Law and jurisprudence

On Stock and Transfer Book and the Remedy of Mandamus

Among the books a stock corporation is required to keep is the stock and transfer book. The stock and transfer book shall contain the following items:

  1. A record of all stocks in the names of the stockholders alphabetically arranged; 
  2. The installments paid and unpaid on all stocks for which subscription has been made, and the date of payment of any installment; 
  3. A statement of every alienation, sale or transfer of stock made, the date thereof, by and to whom made; and 
  4. Such other entries as the by-laws may prescribed.
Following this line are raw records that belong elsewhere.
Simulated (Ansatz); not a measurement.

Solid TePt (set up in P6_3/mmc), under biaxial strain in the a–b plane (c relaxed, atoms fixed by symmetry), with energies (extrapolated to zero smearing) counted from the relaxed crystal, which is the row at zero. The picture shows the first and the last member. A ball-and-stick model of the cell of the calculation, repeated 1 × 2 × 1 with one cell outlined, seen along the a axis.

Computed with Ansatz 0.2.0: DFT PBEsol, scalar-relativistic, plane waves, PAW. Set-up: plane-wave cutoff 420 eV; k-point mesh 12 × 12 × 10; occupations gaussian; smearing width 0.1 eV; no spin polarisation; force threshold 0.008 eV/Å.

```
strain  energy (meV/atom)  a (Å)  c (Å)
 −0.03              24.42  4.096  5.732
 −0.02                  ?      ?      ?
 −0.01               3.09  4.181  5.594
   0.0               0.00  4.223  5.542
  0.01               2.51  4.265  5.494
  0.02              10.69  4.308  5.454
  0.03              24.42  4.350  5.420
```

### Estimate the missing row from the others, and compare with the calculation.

The law requires that the stock and transfer book be kept in the principal office of the corporation or in the office of its stock transfer agent. It shall be open for inspection by any director or stockholder of the corporation at reasonable hours on business days.

The importance of a stock and transfer book cannot be overemphasized. Until and unless the transfer of the shares of stock is duly recorded in the stock and transfer book of the corporation, it is not binding upon the corporation. As such, the transferee cannot as yet exercise the rights of a stockholder.

Remedy of Madamus

Should the corporation refuse to record the transfer in its stock and transfer book, may the transferee institute an action for mandamus to compel the corporation? This was addressed by the Supreme Court in the case of Andaya v. Rural Bank of Cabadbaran.

Andaya v. Rural Bak of Cabadbaran; G.R. No. 188769; 03 August 2016

It is already settled jurisprudence that the registration of a transfer of shares of stock is a ministerial duty on the part of the corporation. Aggrieved parties may then resort to the remedy of mandamus to compel corporations that wrongfully or unjustifiably refuse to record the transfer or to issue new certificates of stock. This remedy is available even upon the instance of a bona fide transferee who is able to establish a clear legal right to the registration of the transfer. This legal right inherently flows from the transferee’s established ownership of the stocks, a right that has been recognized by this Court as early as in Price v. Martin.